6 Podcasts on Work and Parenting That Don’t Use the Phrase “Work-Life Balance” Like It’s A Real Thing

 

Maybe you have a fulfilling, financially lucrative, and flexible work situation. Maybe you have a kid who sleeps through the night, doesn’t nurse like a starving pterodactyl and never gets sick with the kid puking plague. Maybe you’ve reached that mythical asymptotic place on the curve of work and kids that gets as close to having it down as it possibly gets.

Or maybe you’re more like me and literally every woman I know when it comes to work and kids: you’re piecing it together, hopping off the crazy train then sort of wishing you were back on it, looking at that green grass on the other side of wherever you are, , trying to make one and one equal three and game the system and coming up short. Every woman’s version of trying to negotiate motherhood and a professional life (or pause from that life) is full of achingly common themes. Every version can be weighed down with so many unknowns, and every version can feel lonely.

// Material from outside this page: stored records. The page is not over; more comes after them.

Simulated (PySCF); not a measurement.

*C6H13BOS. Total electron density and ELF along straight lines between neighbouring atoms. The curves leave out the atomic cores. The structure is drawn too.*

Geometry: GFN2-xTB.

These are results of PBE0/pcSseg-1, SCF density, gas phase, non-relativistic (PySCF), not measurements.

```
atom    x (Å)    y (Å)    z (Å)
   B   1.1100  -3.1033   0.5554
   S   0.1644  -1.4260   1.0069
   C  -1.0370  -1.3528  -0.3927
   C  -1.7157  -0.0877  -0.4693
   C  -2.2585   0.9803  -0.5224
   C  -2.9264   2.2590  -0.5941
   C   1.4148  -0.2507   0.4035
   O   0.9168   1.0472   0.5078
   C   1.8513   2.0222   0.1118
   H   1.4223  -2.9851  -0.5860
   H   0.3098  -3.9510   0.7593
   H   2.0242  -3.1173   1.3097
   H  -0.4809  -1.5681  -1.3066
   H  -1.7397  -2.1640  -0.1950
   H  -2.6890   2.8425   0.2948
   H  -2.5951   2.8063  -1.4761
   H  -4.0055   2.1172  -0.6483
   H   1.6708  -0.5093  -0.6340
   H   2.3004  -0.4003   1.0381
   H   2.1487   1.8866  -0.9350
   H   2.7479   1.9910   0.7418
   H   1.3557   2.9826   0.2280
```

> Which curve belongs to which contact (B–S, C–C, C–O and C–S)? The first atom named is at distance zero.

These podcasts don’t offer any easy answers, but they do tell nuanced, complex stories, show triumphs and failures with grace and humor, and offer a glimpse of what’s possible.
The Longest Shortest Time: It’s A Real Mother (four-part series): The story of Jane Swift, who campaigned for governor of Massachusetts while she was pregnant and gave birth while in office, made me want to call my mom and thank her for getting through any version of being a working mom in the 80’s. There’s also a story of a working class mom trying to make ends meet, of parents in Sweden living the dream of paid leave and still struggling, and of a company where babies come to work with their parents. There’s an episode on the elusive, unattainable “ideal worker,” and another on “the cliff” women can face professionally in a culture that’s not built for moms to flourish.
Note To Self: Taking The Lead: This four-part series from 2016 follows Rachael and Leslie, two Brooklyn moms who put everything on the line to try and get an app called Need Done off the ground from conception to prototype to trying to convince angel investors to give them millions. The glaring irony is that this app is designed to help parents with demanding professional lives manage and outsource tasks. The series ends with foreign policy analyst Anne-Marie Slaughter, author of the Atlantic article “Why Women Still Can’t Have It All,” and her husband, Princeton professor Andrew Moravscik, telling their family’s story with an honesty and hard-earned wisdom any parent will hear in their voices. 
3,2,1 iRelaunch: This podcast covers everything related to re-entering work after a career break. I love that they cover the emotional side of things, like an episode on not talking yourself out of opportunities and dealing with rejection, as well as the practical topics like how to talk about a career break in interviews and how to make your résumé stand out.

Hit Refresh: The Future is Flexible: Host Adda Birnir founded Skillcrush, an online tech-education company. I’ve taken their classes and love the availability of support and the curriculum’s challenge level and design. (And am totally gonna spruce up my WordPress site with my new skills if I ever stop listening to podcasts and cleaning up Play Doh). Adda interviews Annie Dean, co-founder of a company called Werk that helps companies attract, retain, and support talented women who want job flexibility. Today we drive on smooth, paved highways that cross the country, right? Well, they didn’t exist until the Federal Highway Act of 1956. Annie Dean is basically the Dwight Eisenhower of re-inventing work flexibility, and this podcast is so worth listening to.
Ali Wong on Fresh Air: There are a lot of (dumb) reasons there are not twenty Netflix specials with pregnant or recently postpartum lady comedians like Ali Wong telling jokes about the “savage rituals” of breastfeeding or how stay-at-home moms have it figured out because they get to take a shit in their own bathroom in peace, and it’s not because those things aren’t as gross and funny as every dime-a-dozen dude making a dick joke.  I was laughing so hard hearing Wong talk about her expectations that nursing would be a “lily pad in a meadow and bunnies would gather at my feet while the fat-Hawaiian-man version of “Somewhere Over The Rainbow, ” versus the reality that it was more like  “Leonardo DiCaprio in The Revenant” that I almost forgot all about the wage gap!
Startup Pregnant: The women who tell their stories on this podcast are more type-a and corporate-career-oriented than me, but as I listened to host Sarah Peck do a few interviews it became so clear that whether she was interviewing entrepreneurs, CEO’s, or non-profit leaders, their deeply honest stories and struggles were the same as mine in every important way. The podcast operates on 10 “Core Values” that show up consistently in every episode, including “Work life balance is  a myth. There is fit and there is tension,” and “Culture change starts with stories.” I couldn’t agree more.